Wichita Police Department launches youth-crime intervention effort
WICHITA, Kan. (KWCH) - The Wichita Police Department on Monday announced the formation of a unit to help with intervention efforts, proactively addressing youth involved in gangs and illegal behavior. WPD Chief Gordon Ramsay said crimes committed by minors are on the rise in Wichita.
“We have seen an uptick in juvenile crime in recent years,” Ramsay said.
The WPD, in collaboration with Sedgwick County Juvenile Services, created a WPD Juvenile Intervention Unit (JIU). The WPD said the newly-created unit consists of a WPD sergeant, two WPD detectives, and two juvenile intervention officers.
“Youth who offend at a young age are more likely to become chronic and violent offenders as they age, and the best opportunity to intervene is as early as possible,” Wichita police said. “Because the first contact is often the police, we are in a position to be the most helpful. JIU staff will coordinate with child welfare groups, schools, treatment providers, and youth organizations to more effectively help Wichita’s youth.
The WPD said the JIU will use practices such as focused deterrence, diversion, and restorative justice “to keep youth out of the criminal justice system and onto positive paths by increasing their access to service providers in (the) community.”
“We are concerned about youth involved in illegal behavior and need to improve our rates of recidivism, help our youth and reduce crime,” Ramsay said. This newly created team will be investing in Wichita youth to assist them in getting the resources and support to be successful."
It’s all about helping children and teens before they get in trouble, Ramsay said.

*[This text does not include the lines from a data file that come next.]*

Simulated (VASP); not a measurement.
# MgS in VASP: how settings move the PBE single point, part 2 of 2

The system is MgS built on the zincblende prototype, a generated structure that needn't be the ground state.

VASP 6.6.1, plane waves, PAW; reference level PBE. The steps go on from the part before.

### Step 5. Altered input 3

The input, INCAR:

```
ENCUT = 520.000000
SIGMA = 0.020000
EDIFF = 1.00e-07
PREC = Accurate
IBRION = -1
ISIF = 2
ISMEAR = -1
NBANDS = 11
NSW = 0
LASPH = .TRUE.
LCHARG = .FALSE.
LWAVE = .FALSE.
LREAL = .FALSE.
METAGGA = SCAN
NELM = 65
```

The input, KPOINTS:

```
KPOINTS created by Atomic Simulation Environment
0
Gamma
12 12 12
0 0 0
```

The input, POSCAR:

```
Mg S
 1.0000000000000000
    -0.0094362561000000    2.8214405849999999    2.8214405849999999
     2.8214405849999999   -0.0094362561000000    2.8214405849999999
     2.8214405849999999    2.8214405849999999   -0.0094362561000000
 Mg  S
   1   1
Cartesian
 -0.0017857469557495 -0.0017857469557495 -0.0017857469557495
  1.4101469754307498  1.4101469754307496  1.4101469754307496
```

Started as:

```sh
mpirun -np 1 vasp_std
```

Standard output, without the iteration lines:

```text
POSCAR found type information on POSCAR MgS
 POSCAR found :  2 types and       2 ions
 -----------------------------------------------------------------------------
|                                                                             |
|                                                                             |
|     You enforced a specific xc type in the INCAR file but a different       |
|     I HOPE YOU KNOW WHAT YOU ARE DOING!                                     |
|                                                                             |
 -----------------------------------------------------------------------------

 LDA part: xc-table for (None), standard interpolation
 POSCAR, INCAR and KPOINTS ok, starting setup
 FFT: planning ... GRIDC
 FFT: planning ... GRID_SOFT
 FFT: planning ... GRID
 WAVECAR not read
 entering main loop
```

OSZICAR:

A concerned mother of a Wichita teen who has committed multiple crimes as he’s gotten older hopes the WPD’s new program can reach him. She said her son is now 16 and she’s hopeful he’ll realize that his actions could have serious consequences.
Beyond just her personal situation with her son, the mother, who asked to remain anonymous, thinks Wichita desperately needs the Juvenile Intervention Unit. She said a program like this could have helped her son about three years ago.
“I think it would’ve helped because of all the times he’s interacted with police and nothing’s really happened,” she said. “He thinks he’s untouchable.”
Like Chief Ramsay, she hopes the WPD’s new intervention unit will stop teens from committing crimes before they find themselves in trouble with the law.